Chakwal’s oldest village losing its historic sites


One of the Maari (grand house) built by a Sikh family before partition. — Photos by the writer
One of the Maari (grand house) built by a Sikh family before partition. — Photos by the writer

To the south of Chakwal lies its oldest village Bhoun. Stretching on both sides of Chakwal-Sargodha Road, the village still holds its cultural touch where Jalsa (bulls’ contest), Chhat (a traditional game of weight lifting) are still in vogue alongside modern day life.

The village is dotted with numerous historic sites including grand houses, havelis, ponds, temples and old trees.

Before partition, Bhoun’s population was predominantly Hindu whose major source of income used to be trade and they were well off.

The village remained the largest trade market of the district for decades.

Chakwal’s renowned historian late Professor Anwar Beg Awan who also hailed from Bhoun traces the history of Bhoun in Maha Bharta.

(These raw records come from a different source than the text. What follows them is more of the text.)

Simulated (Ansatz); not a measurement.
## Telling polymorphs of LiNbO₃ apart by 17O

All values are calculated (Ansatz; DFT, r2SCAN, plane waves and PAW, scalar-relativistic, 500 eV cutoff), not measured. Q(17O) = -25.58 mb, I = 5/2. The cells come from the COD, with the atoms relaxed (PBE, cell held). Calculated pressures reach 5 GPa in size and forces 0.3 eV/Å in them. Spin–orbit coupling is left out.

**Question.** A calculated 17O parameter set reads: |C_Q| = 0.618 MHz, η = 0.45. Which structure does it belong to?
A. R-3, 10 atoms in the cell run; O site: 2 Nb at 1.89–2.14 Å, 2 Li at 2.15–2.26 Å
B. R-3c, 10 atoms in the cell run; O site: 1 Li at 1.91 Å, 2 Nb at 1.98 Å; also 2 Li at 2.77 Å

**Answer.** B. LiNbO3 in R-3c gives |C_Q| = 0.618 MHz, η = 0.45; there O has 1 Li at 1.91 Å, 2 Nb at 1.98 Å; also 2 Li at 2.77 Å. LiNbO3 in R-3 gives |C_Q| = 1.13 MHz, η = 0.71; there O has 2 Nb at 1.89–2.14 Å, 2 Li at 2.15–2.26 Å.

He says there is a reference to Bhoun in the epic book written in 3122BC, calling it the capital of Daroopad Nagar which was a state of present day Punjab.

But Mr Beg was also of the view that Bhoun was the name of one of the sons of Raja Dahir who laid the foundation of this town.

Over a 100 years old Banyan tree on the main road in Bhoun village.
Over a 100 years old Banyan tree on the main road in Bhoun village

“The Glossary of Tribes and Castes testifies that Bhoun was the son of Raja Dahir,” says Prof Awan in his book Dhan Malooki.

According to him, Bhoun came into existence some 700 years ago. As the town was established by Hindus, it still retains the ruins of Hindu temples.

Although the havelis and other grand houses are still in good shape as they were occupied by the Muslim migrants, temples have been ruined and ponds have vanished.

The vast land associated with ponds and temples have been occupied by the influential residents of the village. Muslims razed some temples to avenge the demolition of Babari Mosque.

The Janj Ghar (Janj House) built by Bikram Jeet about 200 years ago still stands with its grandeur being intact. Mohammad Imran, the current owner of this grand house, has been offered the price of his choice but he refused to sell it.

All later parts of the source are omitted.